Something happened to me yesterday that never happens to me. I mean never. I’ve heard of this happening, you know, to other people…but not to me. Ok, I take that back, it happened to me once in a grocery store when I was about twenty-one. I was hit on while running an errand.
Maybe I’m just oblivious. Maybe it happens and I just don’t recognize it happening. That’s exactly that happened yesterday. I walked into the bank, which I never ever do. I always go through the drive-through or run to the ATM, but I’d gotten off work early and decided to run in really quickly and do what I needed to do, despite being dressed in workout clothes and coming straight from the gym. I stepped out of line to grab a deposit ticket and filled out the pertinent information and quickly stepped back in line. Who knew the bank would be hoppin’ at 3:30 on a Friday afternoon? I jumped back into line as I saw someone walk in and get ahead of me out the corner of my eye while I was filling in the deposit ticket. So, there I am, standing there in tight workout clothes, and the guy in front of me turns around and asks me if our old ATM cards would work since the bank was recently bought out by a new company. So I’m standing there talking to him, as the line slowly moves forward and the guy starts telling me he’s divorced. Which at the time, I thought was odd, I thought Why is this stranger telling me he’s divorced? So, we’re standing there and he’s making small talk and we get up to the front of the line and he turns and looks at me and says, “So, do you have any plans for the weekend?” So I smile and say I’m not really sure what I’m doing, but that it’s supposed to be beautiful. And then, it’s his turn and he goes up to the front of the bank. So there I am, standing in line with a puzzled look on my face putting together the pieces of the puzzle: he told me he’s divorced and that he lives in town, he just asked me about my weekend…was I just hit on?

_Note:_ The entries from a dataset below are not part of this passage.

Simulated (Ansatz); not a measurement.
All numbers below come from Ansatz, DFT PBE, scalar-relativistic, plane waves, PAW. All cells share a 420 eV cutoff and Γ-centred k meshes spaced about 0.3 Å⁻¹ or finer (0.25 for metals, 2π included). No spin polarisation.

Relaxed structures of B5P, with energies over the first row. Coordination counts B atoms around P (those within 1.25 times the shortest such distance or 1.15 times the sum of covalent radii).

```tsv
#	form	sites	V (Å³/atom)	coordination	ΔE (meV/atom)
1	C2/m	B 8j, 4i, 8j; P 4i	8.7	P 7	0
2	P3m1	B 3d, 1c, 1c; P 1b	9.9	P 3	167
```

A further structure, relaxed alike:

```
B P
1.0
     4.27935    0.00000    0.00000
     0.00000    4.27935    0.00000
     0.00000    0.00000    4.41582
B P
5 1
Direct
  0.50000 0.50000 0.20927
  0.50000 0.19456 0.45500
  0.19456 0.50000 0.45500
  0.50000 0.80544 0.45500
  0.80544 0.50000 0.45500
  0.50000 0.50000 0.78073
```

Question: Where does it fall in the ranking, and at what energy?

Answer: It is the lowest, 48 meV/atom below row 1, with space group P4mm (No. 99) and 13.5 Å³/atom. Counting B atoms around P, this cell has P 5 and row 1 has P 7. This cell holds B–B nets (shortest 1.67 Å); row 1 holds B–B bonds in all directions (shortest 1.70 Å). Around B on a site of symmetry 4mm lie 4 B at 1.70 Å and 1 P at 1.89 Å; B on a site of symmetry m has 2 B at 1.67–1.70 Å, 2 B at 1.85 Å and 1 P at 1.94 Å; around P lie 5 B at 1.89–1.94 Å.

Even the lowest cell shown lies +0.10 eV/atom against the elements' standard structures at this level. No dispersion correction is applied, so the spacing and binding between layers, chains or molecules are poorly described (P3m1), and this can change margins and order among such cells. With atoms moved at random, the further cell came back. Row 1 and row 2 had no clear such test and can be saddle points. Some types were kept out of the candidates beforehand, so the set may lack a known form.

I finished my business at the bank, hopped in the car and immediately called one of my best friends at work. As soon as I told her that he told me he was divorced, Christina responds with, “You realize that was your opening, right?” It was? When it comes to men, am I completely retarded: I literally have no know-how. Maybe, this doesn’t happen enough for me to realize when an opportunity presents itself? Or, do opportunities present themselves more often than I realize and I’m just too oblivious to realize it? I talked with my mom about it and, God love her, she looked at me and said, “Well, maybe he does that to everyone? Did he look simple?” Thanks, Ma. Am I alone in this? Or, is anyone else out there as oblivious as me? If this happens again, how can I know it’s happening so that I can respond appropriately? Evidently I need a 101 course in human interaction.